6 questions every lender will ask

Like it or not when you apply for a mortgage you’re going to go through financial scrutiny. How well your financial picture is in order will determine an easy, slow or difficult process. Here’s what you need to know when your file is reviewed…

Mortgage underwriting in today’s environment is a very bureaucratic process. The job of the lender’s underwriter is to mitigate risk for the company and to make sure that the loan that they are signing off on will perform while adhering to financial guidelines. If guidelines are questionable or stretched, that can cause what’s called a buyback to the mortgage company. A buyback is a loan in which the investor forces the originating lender to purchase the loan back for a haircut- a significant hit to a company’s bottom line.

The who, how, what, when, where, why will need to be addressed on every single aspect of your financial picture before your lender signs off. Following is an example of the facts…
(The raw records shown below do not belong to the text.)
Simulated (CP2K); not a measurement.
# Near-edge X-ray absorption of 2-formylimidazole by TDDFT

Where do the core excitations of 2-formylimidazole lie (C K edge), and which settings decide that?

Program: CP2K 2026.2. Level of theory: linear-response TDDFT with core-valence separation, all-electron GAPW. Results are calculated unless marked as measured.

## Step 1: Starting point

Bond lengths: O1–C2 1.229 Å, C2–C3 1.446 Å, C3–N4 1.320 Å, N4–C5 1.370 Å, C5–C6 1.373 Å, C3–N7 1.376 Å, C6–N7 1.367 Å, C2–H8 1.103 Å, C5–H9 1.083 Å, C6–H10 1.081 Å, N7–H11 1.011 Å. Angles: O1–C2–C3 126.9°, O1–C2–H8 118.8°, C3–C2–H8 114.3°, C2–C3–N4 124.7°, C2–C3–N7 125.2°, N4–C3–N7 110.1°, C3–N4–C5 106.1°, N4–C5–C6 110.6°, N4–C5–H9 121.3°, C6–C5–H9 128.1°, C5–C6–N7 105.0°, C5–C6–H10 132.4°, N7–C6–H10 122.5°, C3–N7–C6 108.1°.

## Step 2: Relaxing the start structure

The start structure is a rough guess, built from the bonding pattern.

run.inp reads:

Previous derogatory credit event–this includes a previous short sale, bankruptcy or foreclosure, or deed in lieu. The underwriter will need:

Who: which people

How: house went back to bank in trustee’s sale

What: foreclosure for example

When: trustee sale date with deed

When: how long ago

Where: property location with specific address

How: payments were not made

By addressing the who, how, what, when, where, why on each aspect of your finances, you’re loan process will be far easier. If you’re missing a critical piece of documentation, that can cause a delay. If for example you were tied to another property, that you no longer own and there was another party involved, no matter how detailed or how complex, or how intricate a previous financial situation might be, it is absolutely critical address there questions on that event. Supporting documentation including not limited to any of the following could very easily help piece together your mortgage for a more successful outcome:

  • Previous bankruptcy-papers all pages all schedules including the schedule of creditors
  • Previous divorce all pages and schedules including the marital settlement agreement no matter how long ago you were divorced
  • Tax payment plan documentation if applicable
  • Detailed explanation on job gaps, nature of your employment, and an offer letter if applicable to a new job
  • Bank statement all pages even if blank
  • Gift funds- no blacked out bank statements, must show a clear donor ability to provide funds.

While all this might seem counterintuitive it is a byproduct of the bureaucratic mortgage loan process all lenders today face. A sharp loan officer who is skilled in these areas can quickly identify the challenges in your financial picture and specifically, give you exactly what you need to provide so you’re process is not only smooth, but fast as well.